Backup data in a robust way

Robin_Verlangen · January 2, 2013, 9:35am

Hi there,

What would be the best way to create backups of the data in ES? In my use
case the data is append-only (log storage etc).

I was thinking about closing the index, gzip the entire folder on every
node (not so easy to coordinate), and store it on something like Amazon S3.
However I would like to know whether there are more solid solutions to this.

Best regards,

Robin Verlangen
Software engineer
*
*
W http://www.robinverlangen.nl
E robin@us2.nl

http://goo.gl/Lt7BC

Disclaimer: The information contained in this message and attachments is
intended solely for the attention and use of the named addressee and may be
confidential. If you are not the intended recipient, you are reminded that
the information remains the property of the sender. You must not use,
disclose, distribute, copy, print or rely on this e-mail. If you have
received this message in error, please contact the sender immediately and
irrevocably delete this message and any copies.

--

dadoonet · January 2, 2013, 10:05am

Hey Robin,

I found this Gist: Backup and restore an Elastic search index (shamelessly copied from http://tech.superhappykittymeow.com/?p=296) · GitHub
https://gist.github.com/1939828

I never tested it myself.

Have a look also at: Backup Elasticsearch node · GitHub
https://gist.github.com/4380715
Never tested it also...

That said, I think that in the next versions, some tools will appears and
probably will cover this need.

HTH
David

Le 2 janvier 2013 à 10:35, Robin Verlangen robin@us2.nl a écrit :

Hi there,

What would be the best way to create backups of the data in ES? In my use
case the data is append-only (log storage etc).

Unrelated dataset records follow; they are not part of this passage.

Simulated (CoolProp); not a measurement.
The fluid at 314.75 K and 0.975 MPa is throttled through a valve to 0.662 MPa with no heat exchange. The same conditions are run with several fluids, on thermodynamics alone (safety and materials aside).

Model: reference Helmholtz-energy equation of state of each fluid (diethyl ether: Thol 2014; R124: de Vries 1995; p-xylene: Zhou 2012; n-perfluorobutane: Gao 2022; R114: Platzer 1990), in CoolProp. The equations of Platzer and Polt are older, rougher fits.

I was thinking about closing the index, gzip the entire folder on every node
(not so easy to coordinate), and store it on something like Amazon S3. However
I would like to know whether there are more solid solutions to this.

Best regards,

Robin Verlangen
Software engineer

W http://www.robinverlangen.nl http://www.robinverlangen.nl
E robin@us2.nl mailto:robin@us2.nl
http://goo.gl/Lt7BC

Disclaimer: The information contained in this message and attachments is
intended solely for the attention and use of the named addressee and may be
confidential. If you are not the intended recipient, you are reminded that the
information remains the property of the sender. You must not use, disclose,
distribute, copy, print or rely on this e-mail. If you have received this
message in error, please contact the sender immediately and irrevocably delete
this message and any copies.

--

--
David Pilato
http://www.scrutmydocs.org/
http://dev.david.pilato.fr/
Twitter : @dadoonet / @elasticsearchfr / @scrutmydocs

--

Robin_Verlangen · January 2, 2013, 1:52pm

Hi David,

Thank you for your reply. The second gist is about the same as I was
thinking about. Seems that I'll have to keep track of my data, or find it
through the API.

Best regards,

Robin Verlangen
Software engineer
*
*
W http://www.robinverlangen.nl
E robin@us2.nl

http://goo.gl/Lt7BC

Disclaimer: The information contained in this message and attachments is
intended solely for the attention and use of the named addressee and may be
confidential. If you are not the intended recipient, you are reminded that
the information remains the property of the sender. You must not use,
disclose, distribute, copy, print or rely on this e-mail. If you have
received this message in error, please contact the sender immediately and
irrevocably delete this message and any copies.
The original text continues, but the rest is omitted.